To illustrate, Figure 1 presents data from 1979 to the present, taken from the University of Michigan's consumer sentiment survey, on how households view their current and expected (over the next year) personal finances. Shown for comparison is the response to a more general, open-ended question (asked by 
Gallup 
) about whether people are satisfied (or not) with "the way things are going" in the United States. The three sets of responses, and all other data series mentioned in this post, are measured on comparable scales: Percent positive ("better" or "satisfied") minus percent negative ("worse" or "unsatisfied") + 100. [1] A score of 100 is thus the dividing line; values above 100 imply that a plurality (ignoring the undecided) are "satisfied" or see things as getting better.
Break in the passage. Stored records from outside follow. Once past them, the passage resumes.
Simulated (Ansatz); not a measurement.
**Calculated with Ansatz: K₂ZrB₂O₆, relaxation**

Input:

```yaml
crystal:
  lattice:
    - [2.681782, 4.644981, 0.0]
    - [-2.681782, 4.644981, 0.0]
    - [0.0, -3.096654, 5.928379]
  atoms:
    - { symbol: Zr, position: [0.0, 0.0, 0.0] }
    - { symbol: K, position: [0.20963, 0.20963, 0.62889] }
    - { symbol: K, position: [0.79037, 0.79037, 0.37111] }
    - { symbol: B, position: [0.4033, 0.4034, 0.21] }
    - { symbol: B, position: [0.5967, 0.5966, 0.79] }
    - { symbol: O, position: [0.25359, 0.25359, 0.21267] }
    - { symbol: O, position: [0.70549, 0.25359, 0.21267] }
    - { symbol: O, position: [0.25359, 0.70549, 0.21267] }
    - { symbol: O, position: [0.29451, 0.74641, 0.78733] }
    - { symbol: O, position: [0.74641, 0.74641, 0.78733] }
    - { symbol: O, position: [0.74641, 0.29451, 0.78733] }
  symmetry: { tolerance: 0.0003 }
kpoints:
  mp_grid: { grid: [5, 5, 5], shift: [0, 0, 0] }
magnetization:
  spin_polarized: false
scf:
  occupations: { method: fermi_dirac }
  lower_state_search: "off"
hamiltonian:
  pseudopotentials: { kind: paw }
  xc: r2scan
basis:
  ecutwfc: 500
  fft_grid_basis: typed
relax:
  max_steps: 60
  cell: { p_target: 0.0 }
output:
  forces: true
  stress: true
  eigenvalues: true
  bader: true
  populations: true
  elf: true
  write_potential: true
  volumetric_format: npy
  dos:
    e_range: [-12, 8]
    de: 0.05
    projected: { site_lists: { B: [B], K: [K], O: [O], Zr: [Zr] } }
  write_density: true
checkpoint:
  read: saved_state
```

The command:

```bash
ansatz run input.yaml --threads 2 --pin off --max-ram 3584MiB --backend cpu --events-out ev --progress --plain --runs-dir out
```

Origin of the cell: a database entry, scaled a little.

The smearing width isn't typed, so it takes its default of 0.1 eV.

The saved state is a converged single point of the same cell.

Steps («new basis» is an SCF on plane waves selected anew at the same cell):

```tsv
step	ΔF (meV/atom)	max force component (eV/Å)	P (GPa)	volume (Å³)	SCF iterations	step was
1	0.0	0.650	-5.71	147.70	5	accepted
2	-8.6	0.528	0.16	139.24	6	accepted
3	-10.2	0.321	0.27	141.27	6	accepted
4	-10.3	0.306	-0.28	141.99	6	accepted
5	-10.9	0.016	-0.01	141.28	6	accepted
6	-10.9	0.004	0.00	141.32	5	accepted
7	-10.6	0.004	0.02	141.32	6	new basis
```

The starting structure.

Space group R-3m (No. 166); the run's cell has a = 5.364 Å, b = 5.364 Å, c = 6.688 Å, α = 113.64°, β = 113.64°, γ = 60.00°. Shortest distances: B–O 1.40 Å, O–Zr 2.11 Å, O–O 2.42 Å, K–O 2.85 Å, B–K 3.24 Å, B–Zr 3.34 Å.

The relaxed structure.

The three series do tend to move together. Not surprisingly, for example, all decline around recessions (shown as shaded bars in the figure). However, the recent divergence between people's views of their own finances and their assessments of "the way things are going" more generally is striking. The reading on the "better off than last year" gauge plunged during the recent recession but has risen steadily and, excepting a late 1990s surge, is now as high as in any period since 1979. Respondents' expectations for changes in their personal finances vary less but are also now relatively high—close to where they were during the economic recovery of the 1980s. In contrast, people have continued to tell Gallup that they are very unsatisfied with the way things are going. That index began to fall at the beginning of the last decade and was already very low when the recent recession hit. Rather than recovering with the economy and with sentiment indexes, however, this measure of national mood has remained at historically low levels.

The recent contrast between the behaviors of consumer sentiment and broader indicators of public satisfaction is robust to alternative ways of framing the question. For example, a possible explanation of the divergence seen in Figure 1 is that people feel reasonably good about their own situations but are worried about the economy as a whole. Another possible resolution follows from the observation that Figure 1 compares actual and expected 
changes 
in personal finances with the 
level 
of satisfaction or dissatisfaction with the state of the country: It's logically possible that people simultaneously see near-term improvements while remaining pessimistic about the longer-run prospects for the economy. To try to address both possibilities, Figure 2 below compares responses about "the way things are going" with the responses to a question from the Michigan survey about expected business conditions over the next five years[2]Responses to the latter question should elicit how people feel about the economy as a whole, as opposed to their personal situations, and a five-year window should capture more long-term views of the economy.



Figure 2 shows that consumers' expectations about business conditions over the next five years are indeed correlated with their assessments of the way things are going in the country. In particular, the decline in expected business conditions that began around 2000 might help explain the fall, beginning at about the same time, in the broader measure of satisfaction. [3] However, Figure 2 also shows the same puzzling divergence of the past few years seen in Figure 1: Expected business conditions (University of Michigan) have recovered to more or less normal levels, while satisfaction with the way things are going (Gallup) has remained historically low.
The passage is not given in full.